‘IT’ Review

By: Katie Percha

Everybody is afraid of something, and for a motley crew of kids in a small town in Maine, their worst fears come to life. Amidst summer bullies and a clown threatening that they’ll “float too,”  the new It movie is one that will span generations.

Starring young actors such as Stranger Things’ Finn Wolfhard as the obnoxious, bespectacled Richie “Trashmouth” Tozier, this movie is one that each viewer will walk away from with a different individual experience. Senior Colton Plautz saw the movie in theaters, and it definitely shook him up. “I felt so extremely horrified that my girlfriend, who was next to me, was horrified that I was horrified,” he noted.

Set in Derry, Maine, a small town in which things are never as they seem, It opens on brothers Bill and Georgie Denbrough stuck inside on a rainy day. As Georgie leaves to run down the street with his paper boat floating along, the aura is set for one of the most iconic horror scenes. There is an almost exact replication between the 1990 scene and the 2017 scene, right down to Pennywise the Clown’s introduction and Georgie Denbrough’s demise. Senior Carly Orick said, “the scene with Georgie made me so sad. He deserved so much better.” This scene is both heart-wrenching and terrifying, and watching the young, endearing Georgie face the menace that will haunt the kids for the rest of the movie keeps the watcher at the edge of their seat.

As all of the kids are introduced, from paranoid Eddie Kapsbrack to Mike Hanlon, who just can’t pull his weight on the family farm, there is a movie that is reminiscent of Stand by Me and other teenage flicks that last in the audience’s’ memory. However, there is, of course, still the lingering terrors awaiting them.

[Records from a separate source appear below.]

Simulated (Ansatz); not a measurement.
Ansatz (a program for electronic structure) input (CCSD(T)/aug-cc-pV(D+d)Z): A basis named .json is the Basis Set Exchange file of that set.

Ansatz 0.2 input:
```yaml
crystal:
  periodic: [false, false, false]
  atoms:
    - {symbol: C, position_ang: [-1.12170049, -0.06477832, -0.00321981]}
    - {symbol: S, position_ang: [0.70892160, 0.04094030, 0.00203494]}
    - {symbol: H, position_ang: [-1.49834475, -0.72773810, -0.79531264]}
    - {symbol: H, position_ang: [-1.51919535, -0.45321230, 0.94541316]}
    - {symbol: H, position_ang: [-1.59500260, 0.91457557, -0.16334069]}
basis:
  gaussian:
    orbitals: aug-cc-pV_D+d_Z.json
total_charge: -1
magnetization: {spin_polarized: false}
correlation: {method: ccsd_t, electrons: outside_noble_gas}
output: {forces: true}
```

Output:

Pennywise the Clown, one of Steven King’s most infamous villains, sets his sights on this group of friends– The Losers’ Club, as they’ve dubbed themself– and presents himself to them in all different ways. From Bill Denbrough’s dead brother Georgie to Beverly Marsh’s “overprotective” father, Pennywise finds many ways to terrify the kids to the core. Pennywise manifests himself into fears that the everyday person can relate to, which makes this flick all the more horrifying. “My biggest fear is the dark, so you can understand why I did not go see this movie– I don’t want Pennywise coming after me at night,” senior Emily Pierce said.

The 2017 film is a remake of the 1990 version. This version includes the story of when they were kids, rather than the 1990 version including both the kids’ and adults’ story. Personally, I liked the way they separated the movies this time around– the 1990 movie was just over three hours long, and filled with as many details as King’s 1,150 page book. However, the 2017 film is around the typical two-hour time stamp, and all of the details that are needed are included.

Scary, fresh, and even a little too close to home for comfort, It is a movie that is, in a word, unforgettable. From the spectacular acting chops of characters young and old to the special effects that make Pennywise’s antics seem like they’re happening next to you, this movie is what one can call a modern classic. Whether you’re a horror fan or a teen movie buff, It will cause nightmares for generations to come– just as Stephen King intended.